Description of problem: In a compute node scale out scenario, we are not able to bring up the nodes during deployment (stack update). We are manually able to bring up the nodes using 'ironic node-set-power-state <uuid> on' but for the same node, ipmitool command is not able to bring up the node. We are able to successfully introspect the nodes. Version-Release number of selected component (if applicable): RHOS 8 How reproducible: Always Actual results: Nodes not coming up during deployment. Expected results: Nodes should come up during deployment.
What is your hardware model? Looks like Dell, right? Could you check (via iDrac web interface) that IPMI access is properly enabled and the user you use is allowed to use it? Have you tried pxe_drac driver?
Yes. Its Dell. IPMI access is properly enabled and there is only one user, the administrator who has full access to it. I have not tried pxe_drac driver.

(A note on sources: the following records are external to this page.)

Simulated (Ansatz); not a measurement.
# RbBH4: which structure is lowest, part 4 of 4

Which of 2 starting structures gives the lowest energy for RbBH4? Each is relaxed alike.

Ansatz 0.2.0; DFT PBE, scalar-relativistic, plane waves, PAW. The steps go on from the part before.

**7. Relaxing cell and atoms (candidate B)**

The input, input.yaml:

Hi, So, I quick looked at the logs and so far the only error I can find in the recent (29/01/17) ironic conductor logs is: 2017-01-29 03:55:30.435 48368 WARNING ironic.drivers.modules.agent_base_vendor [-] Failed to soft power off node 99bbebec-9afd-451a-a4a6-ac9491a8ce31 in at least 30 seconds. Error: RetryError[Attempts: 7, Value: power on] Which indicates that the IPA ramdisk couldn't turn off by itself and Ironic fallback to a hard power off after all the attempts have failed. Later in the logs you can also see this: 2017-01-29 16:20:13.499 48368 DEBUG ironic.common.states [req-29646631-9d47-45ac-b516-5b3e1d821808 ] Exiting old state 'active' in response to event 'delete' on_exit /usr/lib/python2.7/site-packages/ironic/common/states.py:199 Which means that, Ironic actually deployed the image but later received a request to delete the instance, which I assume is heat rolling back after <something> has failed in the stack update process. I also couldn't find any relevant logs that indicates that power controlling the nodes with IPMITOOL has actually failed, can you please test the "ironic node-set-power-state <node UUID/name> {on, off}" and let us know if it works ? Because we invoke the same method in the driver's API when we need to power off/on the node as part of the deployment. ... So, two theories: 1) Due the failure of the soft power off, Ironic hard powered the node off and that corrupted the data that was written onto the disk, so the image deployed never came up. It would be good to understand why it actually failed when it was attempt to soft power off. One suggestion to debug it would be to enable Ironic to collect the logs from the IPA ramdisk, please take a look at: http://docs.openstack.org/developer/ironic/deploy/troubleshooting.html?highlight=retrieve#retrieving-logs-from-the-deploy-ramdisk 2) Some other component failed in the stack update process and that lead to heat to rollback and un-provision the nodes in Ironic. I'm still skimming the logs to see if I can find something about it.
Yes. I am able to bring up the node using 'ironic node-set-power-state <node UUID> on'. Also, please note that there was a failed scale-out operation carried out in which deployment was successful, but 'nova hypervisor-list' did not show the newly scaled nodes. Also, all the ironic nodes were in maintenance mode. They were deleted from the undercloud using 'nova delete <instance_id>' and 'ironic node-delete <node_id>' and then introspected again to carry on the deployment after which this issue is seen. Now when I boot the node using ironic, it boots with local disk and it loads the previously deployed OS.
> Yes. I am able to bring up the node using 'ironic node-set-power-state <node UUID> on'. So, does it mean that this bug self-healed, and now you're facing https://bugzilla.redhat.com/show_bug.cgi?id=1418566 instead? If you can power on/off nodes, it's no longer an ipmitool problem. If you do experience problems with power management, please try pxe_drac drivers instead of ipmitool ones.
We were able to bring up the node using ipmitool yesterday and we think this is more of a problem with heat rather than ipmitool / ironic.
Ok, I'm closing this bug in favor of https://bugzilla.redhat.com/show_bug.cgi?id=1418566, let's continue there.